Timing side channel in OptimalORAM?
Hi Marcel,
Hope you're doing well. I was working with OptimalORAM and I noticed that the current implementation leaks information on whether the type of operation being performed is a read or a store of N elements, but I'm not sure what's causing this.
In particular, I benchmarked OptimalORAM with N ranging from 2^2 to 2^11, and protocol parameters -E ring -R 64 -Z 3 -l. I found that the average store/read ratio across all sizes is 140.60%, and it remains within the 120-145% range for most sizes. This means that store operations are consistently ~40.6% slower than read operations; only size 8 shows a balanced ratio of 100.20%.

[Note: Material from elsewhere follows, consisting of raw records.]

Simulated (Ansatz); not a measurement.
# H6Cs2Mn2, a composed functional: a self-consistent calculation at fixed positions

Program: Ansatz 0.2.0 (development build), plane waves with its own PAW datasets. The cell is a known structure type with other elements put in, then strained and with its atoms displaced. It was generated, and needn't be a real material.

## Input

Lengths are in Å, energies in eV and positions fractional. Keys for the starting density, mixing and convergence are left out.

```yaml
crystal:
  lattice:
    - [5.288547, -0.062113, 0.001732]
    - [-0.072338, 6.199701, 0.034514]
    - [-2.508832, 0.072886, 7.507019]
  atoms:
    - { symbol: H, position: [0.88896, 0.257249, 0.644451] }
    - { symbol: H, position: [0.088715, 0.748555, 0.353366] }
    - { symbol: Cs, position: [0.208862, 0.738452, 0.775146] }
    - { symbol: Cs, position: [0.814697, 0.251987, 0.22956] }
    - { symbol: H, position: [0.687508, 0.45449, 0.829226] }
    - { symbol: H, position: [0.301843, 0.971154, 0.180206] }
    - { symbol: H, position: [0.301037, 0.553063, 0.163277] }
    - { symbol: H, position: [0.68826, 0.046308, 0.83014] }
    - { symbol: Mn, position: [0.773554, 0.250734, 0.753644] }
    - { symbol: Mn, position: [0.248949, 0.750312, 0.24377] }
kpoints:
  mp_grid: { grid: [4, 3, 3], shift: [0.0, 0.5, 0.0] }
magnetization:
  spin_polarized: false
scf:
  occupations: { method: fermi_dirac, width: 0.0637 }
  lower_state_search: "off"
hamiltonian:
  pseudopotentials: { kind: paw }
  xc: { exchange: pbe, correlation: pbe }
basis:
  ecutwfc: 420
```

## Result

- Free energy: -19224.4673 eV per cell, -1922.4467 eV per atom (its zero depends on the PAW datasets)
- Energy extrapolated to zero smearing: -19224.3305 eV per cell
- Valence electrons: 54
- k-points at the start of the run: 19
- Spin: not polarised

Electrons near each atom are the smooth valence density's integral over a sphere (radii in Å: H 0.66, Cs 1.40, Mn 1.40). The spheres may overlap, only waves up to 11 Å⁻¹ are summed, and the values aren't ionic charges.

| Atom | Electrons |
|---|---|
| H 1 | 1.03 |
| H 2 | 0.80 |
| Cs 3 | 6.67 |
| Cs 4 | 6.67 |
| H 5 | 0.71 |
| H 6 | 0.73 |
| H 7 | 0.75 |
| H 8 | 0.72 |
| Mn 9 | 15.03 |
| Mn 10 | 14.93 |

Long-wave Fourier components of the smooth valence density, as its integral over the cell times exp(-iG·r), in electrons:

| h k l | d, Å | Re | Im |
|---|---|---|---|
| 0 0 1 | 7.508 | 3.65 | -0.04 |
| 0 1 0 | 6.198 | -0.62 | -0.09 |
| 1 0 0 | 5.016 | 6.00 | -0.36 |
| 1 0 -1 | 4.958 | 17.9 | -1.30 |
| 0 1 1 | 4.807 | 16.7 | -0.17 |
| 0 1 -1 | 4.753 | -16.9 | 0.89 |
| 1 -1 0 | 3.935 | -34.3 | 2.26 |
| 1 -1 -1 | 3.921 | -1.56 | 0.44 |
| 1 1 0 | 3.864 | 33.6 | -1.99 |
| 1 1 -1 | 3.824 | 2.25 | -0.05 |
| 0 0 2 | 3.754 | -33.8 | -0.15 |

I'm attaching the results and the.mpc benchmark file (as .txt for GitHub). I've executed this benchmark as ./Scripts/compile-run.py -E ring -R 64 -Z 3 -l benchmark_core_oram for a given number of repetitions, but the variance is low and executing it once might suffice to reproduce this.
I've taken a look at the code to understand the reason. I haven't seen anything obvious in oram.py. In fact, I noticed that both read and write of AbstractORAM use the access method, and that the Boolean parameter that indicates whether a value has been read or written is only used in the context of a secure if_else branch. However, I guess that the compiler may be optimizing something for read operations, since these are run in fewer rounds than write operations despite the MBs transferred being the same, and this translates in a timing difference. Do you have any insights on what's happening?
Thank you!
OptimalORAM uses LinearORAM for the given sizes, which does not need to change the array for reading as it uses a simple scan. This explains the disparity. You shouldn't observe a difference if you use the access method, which is the intended method for hiding the kind of access. The security proposition is based on all parties having access to the high-level code, so they inherently know the kind of access if the code explicitly calls reading or writing. You can use RecursiveORAM to test the more sophisticated structure where reading and writing should come at the same cost.
Thank you. I had experimented with RecursiveORAM and PathORAM using the getters and setters, and I noticed that the read and store times were the same. Since OptimalORAM uses LinearORAM or RecursiveORAM, somehow I had assumed it would show the same behavior as RecursiveORAM throughout. Thanks for the clarification!